This uncertainty, on the other hand, must be nonzero, and you can in fact give a good bound for it: $$ \Delta L_x \Delta L_y \geq \frac14 \left|⟨[L_x,L_y]⟩\right|^2 = \frac\hbar 4 \left|⟨L_z ⟩\right|^2 =\frac14\hbar^2 l. $$ This is further simplified by the fact that $\Delta L_x$ must equal $\Delta L_y $ by symmetry reasons (choose your favourite argument), so the two results above mean that the expected squares of the $x$ and $y$ components are bounded below by a nonzero amount: $$⟨L_x^2⟩=⟨L_y^2⟩\geq\frac14\hbar^2 l.$$

If you insist on trying to use a semiclassical model, then this means that you cannot ignore the magnitude of $L_x$ and $L_y$, even if their expected value is zero. The usual resolution is to say "well, they're somewhere in this circle" and to pretend that the problem doesn't exist. This yields the pretty 'cone' pictures that feature so prominently in Beiser...

^Source

but in the end you're still ignoring the fact that you cannot draw the angular momentum, because it can never* have all three of its components be well-defined.

^{* Unless $l=0$.}

convert units for spectral irradiance

How can I convert

$$ W m^{-2} sr^{-1} nmm^{-1} $$

to

$$ W m^{-2} nm^{-1} $$

I have the following matlab code to illustrate the spectral energy distribution of solar radiation:

h = 6.626e-34;      % Planck's Constant = 4.135 x 10^-15 eV s
c = 3e8;        % speed of light (MKS)

T= 6000;        % kelvin
k = 1.38066e-23;    % Boltzmann constant in J/K
lamda = 0:20e-9:3200e-9;
p = 2*3.14*h*c*c./(lamda.^5);
b6000 = p./(exp(h*c./(lamda*k*T)-1));

lamda = lamda.*1000000;
plot(lamda,b6000,'.');
title('Planck Radiation Law');
xlabel('Wavelength [\mu{m}]')

ylabel('Irradiance [W m^{-2} sr^{-1} nmm^{-1}]');
xlim([0 3.2]);

This is my result:

How would I change my yaxis to be the same as the example shown?

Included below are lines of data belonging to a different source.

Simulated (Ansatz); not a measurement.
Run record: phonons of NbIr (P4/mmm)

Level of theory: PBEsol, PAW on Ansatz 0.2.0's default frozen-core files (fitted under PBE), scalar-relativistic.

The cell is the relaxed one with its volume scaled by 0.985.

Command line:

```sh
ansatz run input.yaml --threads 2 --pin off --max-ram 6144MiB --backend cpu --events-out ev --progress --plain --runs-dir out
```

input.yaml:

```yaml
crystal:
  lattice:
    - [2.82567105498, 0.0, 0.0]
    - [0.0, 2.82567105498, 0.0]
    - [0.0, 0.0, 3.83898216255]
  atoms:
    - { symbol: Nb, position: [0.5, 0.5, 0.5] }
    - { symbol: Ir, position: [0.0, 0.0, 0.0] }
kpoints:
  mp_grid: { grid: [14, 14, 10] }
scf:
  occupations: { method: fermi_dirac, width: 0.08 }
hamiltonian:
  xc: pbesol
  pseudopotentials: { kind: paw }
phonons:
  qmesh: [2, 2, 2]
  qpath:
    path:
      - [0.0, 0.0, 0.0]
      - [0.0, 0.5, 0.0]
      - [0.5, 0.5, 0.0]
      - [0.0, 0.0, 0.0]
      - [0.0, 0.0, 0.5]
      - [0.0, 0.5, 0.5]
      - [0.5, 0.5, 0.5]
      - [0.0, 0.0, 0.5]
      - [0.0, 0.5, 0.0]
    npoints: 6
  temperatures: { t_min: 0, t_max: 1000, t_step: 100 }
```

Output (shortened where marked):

but I need the yaxis to be in units of

$$ W m^{-2} nm^{-1} $$

so that the curve looks like

From the plot, it seems that dividing the irradiance by 10.^14 would do the trick, is this correct? Could someone explain the unit conversion, for a non-physicist?

This function is taken from here

http://web.mit.edu/8.13/matlab/Examples/planck.m

Updated version:

From all of the advice given here, this is the updated and hopefully correct methods:

h = 6.626e-34; % Planck's Constant
c = 3e8; % speed of light
T = 6000; % absolute temperature
k = 1.38066e-23; % Boltzmann constant in J/K
lambda = 0:20e-9:3200e-9; % wavelength


% spectral radiance
p = 2*h*c*c./(lambda.^5);
b6000 = p./(exp(h*c./(lambda*k*T))-1);
b6000 = (1e-9).*b6000;

% multiply by the square of the ratio of the solar radius of earth's
% orbital radius
b6000 = b6000.*(2.177e-5);


% apply Lambert's cosine law
b6000 = b6000.*pi;

% convert units for lambda
lambda = lambda.*1e6;

% print result
fh = figure(1);
plot(lambda,b6000)
xlabel('Wavelength [\mu{m}]');

ylabel('Irradiance [W m^{-2} nm^{-1}]');

Answer

The dimensional prefactor that ends up in your code is $$ \frac{hc^2}{\lambda^5}=\frac{6.626\times10^{-34}\text{ J s}\times (3\times10^8\text{ m s}^{-1})^2}{(\tilde\lambda \text{ m})^5}, $$ where $\tilde\lambda$ is dimensionless and goes from 0 to 3200×10^-9. This will come out in terms of a number $p$, which is what your code calculates, with some units: $$ \frac{hc^2}{\lambda^5} =p\frac{\text{J s}\times \text m^2\text{ s}^{-2}}{\text{m}^5} =p\frac{\text{W}}{\text{m}^3} =p\frac{\text{W}}{\text{m}^2}\frac{1}{\text m}\frac{10^{-9}\,\text m}{1\,\text{nm}} =10^{-9} p\:\text W\,\text m^{-2}\,\text{nm}^{-1}. $$

Note also that you need to distinguish carefully between radiance (which is the Planck's law quantity you're calculating), which is the power flow per unit of solid angle, and irradiance, which is integrated over solid angle, as detailed in Carl Witthoft's answer.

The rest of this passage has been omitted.